Selection of distribution keys-AnalyticDB(AnalyticDB)-阿里云帮助中心

Choosing the right distribution key is a key design decision when building tables in AnalyticDB for PostgreSQL. A well-chosen distribution key spreads data evenly across compute nodes and keeps related data local, so queries run without moving data over the network.

How distribution keys affect query performance

AnalyticDB for PostgreSQL moves data between compute nodes based on the relationship between the distribution key and the join key in your query. Three execution patterns are possible:

Collocated join — When the join key matches the distribution key, rows that need to be joined are already on the same compute node. No data movement is required.

Redistributed join — When the join key differs from the distribution key, the system performs a redistribute motion: it shuffles rows across compute nodes before joining.

Broadcast join — As an alternative to redistribution, the system performs a broadcast motion: it copies one table entirely to every compute node.

Redistributed and broadcast joins both incur higher network overhead than collocated joins. Choosing distribution keys that enable collocated joins is the primary goal.

Principles for choosing a distribution key

Even data distribution

Choose a column whose values are spread evenly across rows. If the values are skewed — for example, a Boolean column where 90% of rows are true — some compute nodes end up holding more data than others. This is called data skew. Skewed nodes become bottlenecks: they handle a disproportionate share of the query workload and slow down the entire query.

Avoid distribution columns of the Boolean, time, or date type, as these commonly produce skewed distributions.

Local join execution

Choose a column that is frequently used as a join key. When the distribution key matches the join key, AnalyticDB for PostgreSQL executes the join locally within each compute node — no data movement needed. This is the fastest join pattern.

Query predicate filtering

Choose a column that appears frequently in WHERE clause conditions. When a query filters on the distribution key, AnalyticDB for PostgreSQL identifies which compute nodes hold the relevant data and skips the rest. This reduces the number of nodes involved in query execution.

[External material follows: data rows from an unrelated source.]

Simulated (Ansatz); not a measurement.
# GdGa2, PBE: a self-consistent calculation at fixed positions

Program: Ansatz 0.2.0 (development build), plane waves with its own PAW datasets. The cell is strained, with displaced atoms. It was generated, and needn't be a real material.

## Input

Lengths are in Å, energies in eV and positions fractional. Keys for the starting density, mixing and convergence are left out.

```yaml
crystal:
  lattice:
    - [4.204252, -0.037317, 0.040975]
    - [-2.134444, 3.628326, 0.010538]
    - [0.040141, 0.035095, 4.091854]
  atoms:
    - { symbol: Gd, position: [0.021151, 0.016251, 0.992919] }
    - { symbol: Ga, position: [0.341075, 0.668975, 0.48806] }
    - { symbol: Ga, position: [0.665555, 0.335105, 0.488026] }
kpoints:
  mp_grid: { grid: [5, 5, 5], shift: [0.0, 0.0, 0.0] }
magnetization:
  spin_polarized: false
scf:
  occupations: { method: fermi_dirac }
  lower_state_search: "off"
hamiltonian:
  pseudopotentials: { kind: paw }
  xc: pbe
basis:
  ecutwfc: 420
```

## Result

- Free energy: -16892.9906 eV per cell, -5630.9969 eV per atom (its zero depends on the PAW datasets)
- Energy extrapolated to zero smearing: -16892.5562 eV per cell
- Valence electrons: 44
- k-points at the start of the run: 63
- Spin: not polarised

Default behavior when no distribution key is specified

If you do not specify a distribution key when creating a table:

The primary key is used as the distribution key.
If there is no primary key, the first column is used.

Multi-column distribution keys

The distribution key can span more than one column. Use a multi-column key when no single column achieves even distribution on its own.

CREATE TABLE t1 (c1 int, c2 int) DISTRIBUTED BY (c1, c2);

Random distribution

Random distribution spreads rows across compute nodes without regard to column values. It does not support collocated joins or compute node filtering, so it offers the weakest query optimization. Use it only when no column or column combination achieves even distribution.

Selecting a distribution key: a decision guide

Use this sequence to select a distribution key:

Identify a single high-cardinality column that distributes data evenly. The primary key is often a good starting point.
Prefer columns used in frequent joins. A distribution key that enables collocated joins eliminates the costliest query operations.
Avoid low-cardinality types — Boolean, time, or date columns tend to concentrate data on a small number of nodes.
If one column is not enough, use two columns with DISTRIBUTED BY (col1, col2).
Fall back to random distribution only when no column combination produces even distribution.